In 2013 smartphone hardware became consistently great. Flagship smartphones run at about 2GHZ or better and are compatible with LTE 4G, displays are full HD, and GPS is finally power-efficient.
Smartphone maker competition shifted from hardware to user interfaces (UI) and design because faster hardware isn't a significant differentiator. And nowhere did this competition pick up more than in the Android world, different handset makers battled to differentiate their products from others in the Android ecosystem. Here are the 10 best Android phones released in 2013.
Motorola Moto X
Motorola's "touchless" activation, which awakens the Moto X with the "OK Google Now" voice command, makes it unique. Using a very low-power DSP, the Moto X is always ready to search, navigate, send a message or open apps. The unlock pin can even be spoken. The Motorola Skip wearable NFC clip authenticates the Moto X, replacing the need for touch-entered PIN. It is a nice addition, providing privacy, quick unlocking and long passwords.

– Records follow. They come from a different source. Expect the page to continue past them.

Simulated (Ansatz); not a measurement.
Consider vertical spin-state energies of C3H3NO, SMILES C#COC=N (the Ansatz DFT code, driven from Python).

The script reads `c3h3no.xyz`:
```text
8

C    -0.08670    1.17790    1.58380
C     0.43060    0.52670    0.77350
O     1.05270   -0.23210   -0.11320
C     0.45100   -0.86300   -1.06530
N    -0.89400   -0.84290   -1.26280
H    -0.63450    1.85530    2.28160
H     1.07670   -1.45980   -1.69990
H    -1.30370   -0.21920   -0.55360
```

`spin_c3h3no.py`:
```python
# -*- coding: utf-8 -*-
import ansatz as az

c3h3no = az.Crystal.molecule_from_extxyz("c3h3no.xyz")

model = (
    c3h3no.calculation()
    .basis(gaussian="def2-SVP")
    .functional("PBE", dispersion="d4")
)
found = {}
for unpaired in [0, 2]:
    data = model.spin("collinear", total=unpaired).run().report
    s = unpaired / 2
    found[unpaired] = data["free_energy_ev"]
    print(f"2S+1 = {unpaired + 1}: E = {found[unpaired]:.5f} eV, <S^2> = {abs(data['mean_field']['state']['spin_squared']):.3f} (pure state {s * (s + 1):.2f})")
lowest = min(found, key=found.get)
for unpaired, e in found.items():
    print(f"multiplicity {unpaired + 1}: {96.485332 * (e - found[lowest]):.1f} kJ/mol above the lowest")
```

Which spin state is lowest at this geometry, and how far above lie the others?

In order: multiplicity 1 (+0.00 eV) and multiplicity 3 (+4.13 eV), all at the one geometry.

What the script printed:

The display's 316ppi LCD pixel density is nearer the iPhone 5s 326ppi display than the HTC One's 468ppi. The Moto X's hardware and software are solid. It feels good in the hand and can be ordered online with user customized case colors.
LG Nexus 5
The Nexus 5 hardware is impressive. Even more impressive is its $350 off-contract price for this unlocked smartphone. Endowed with Qualcomm's 2.26GHz quad-core Snapdragon S800 processor, a sharp 445ppi 5-inch HD screen and LTE 4G plus Android KitKat 4.4, there is not much else to wish for. The large LCD is housed in a thin, one-third-inch housing that fits comfortably in the hand. Apps running on the S800 processor, combined with the more efficient Android KitKat, are noticeably faster, lightning fast to someone upgrading from a two-year-old Galaxy Nexus or Samsung Galaxy S3.
If the Nexus 5 could match Motorola's touchless activation, it would top this list.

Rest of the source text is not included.